For $q:\mathbb{R}\rightarrow\mathbb{R}$ let $\delta$ be a differential operator of the form
$$
\delta=\frac{d}{dx}+q(x),
$$
defined on some dense subspace of $L^2((0,1),d\mu)$, where $\mu$ is a finite measure. Denote by $\delta^*$ a formal adjoint of $\delta$ with respect to $L^2((0,1),d\mu)$. In other words $\delta^*$ satisfies the relation
$$
\langle \delta \phi, \psi\rangle_{d\mu}=\langle \phi, \delta^* \psi\rangle_{d\mu},
$$
for $\phi,\psi\in C_c^\infty(0,1)$, where $\langle ,\rangle_{d\mu}$ stands for a scalar product on $L^2((0,1),d\mu)$.

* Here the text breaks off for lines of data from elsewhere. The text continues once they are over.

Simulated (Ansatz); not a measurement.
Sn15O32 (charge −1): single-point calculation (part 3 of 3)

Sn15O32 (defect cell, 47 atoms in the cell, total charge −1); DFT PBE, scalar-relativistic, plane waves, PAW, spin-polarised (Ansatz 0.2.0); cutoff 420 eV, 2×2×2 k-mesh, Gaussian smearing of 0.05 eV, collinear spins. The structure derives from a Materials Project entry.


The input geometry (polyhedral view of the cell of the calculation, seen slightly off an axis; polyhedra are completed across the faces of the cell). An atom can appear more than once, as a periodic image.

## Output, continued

Moreover, assume that $f\in L^2((0,1),d\mu)$ is an eigenfunction of the second order differential operator $\delta^* \delta$ with the eigenvalue $\lambda$, i.e.
$$
\delta^* \delta f=\lambda f.
$$
$\textbf{Question:}$ Is that true that necessarily $\lambda\ge 0$?
If $\delta$ was a bounded operator $T$ the question would be trivial, since then a formal adjoint would be a usual adjoint and one would have
$$
\lambda\langle f, f\rangle_{d\mu}=\langle\delta^* \delta f, f\rangle_{d\mu}=\langle \delta f, \delta f\rangle_{d\mu}\ge 0,
$$
and consequently $\lambda\ge 0.$
I don't know well the theory of unbounded operators, so I don't know whether one can transfer the above simple argument to that setting. Any hints will be highly appreciated!
Best Answer
I think there are some parts of this question that need further specification, for example, what are the assumptions on $q$. Let me, however, give my best attempt at answering anyway:
For $f\in C^\infty_c(0,1)$ you clearly have positivity of the eigenvalues by the definition of the formal adjoint. On the other hand restricting $\delta^*\delta$ to $C^\infty_c(0,1)$ makes it a positive symmetric operator. Such an operator might have symmetric extensions. One way to check whether this is the case is to consider the deficiency indices. See for example https://en.wikipedia.org/wiki/Extensions_of_symmetric_operators. Such extensions then might not be positive.
On the other hand, assuming e.g. that $q$ is $C^1(0,1)$ and in the special case in which $\mu$ is the Lebesgue measure, we might show that the quadratic form $Q(v)=\langle \delta^*\delta v,v\rangle+\langle v,v\rangle$ is closable, meaning that if $v_n\to 0$ and $Q(v_n-v_m)\to0$ as $n,m\to\infty$ we have $Q(v_n)\to 0$. In that case, there exist a unique self-adjoint operator, $A$, such that $\overline{Q}(v)=\langle Av,v\rangle$ on $\text{dom}(A)$ called the Friedrich extension of $\delta^*\delta+I$ (here $\overline{Q}$ is the closure of $Q$). It then follows from the Min-Max principle that $A-I$, which is a self-adjoint extension of $\delta^*\delta$ only has positive eigenvalues.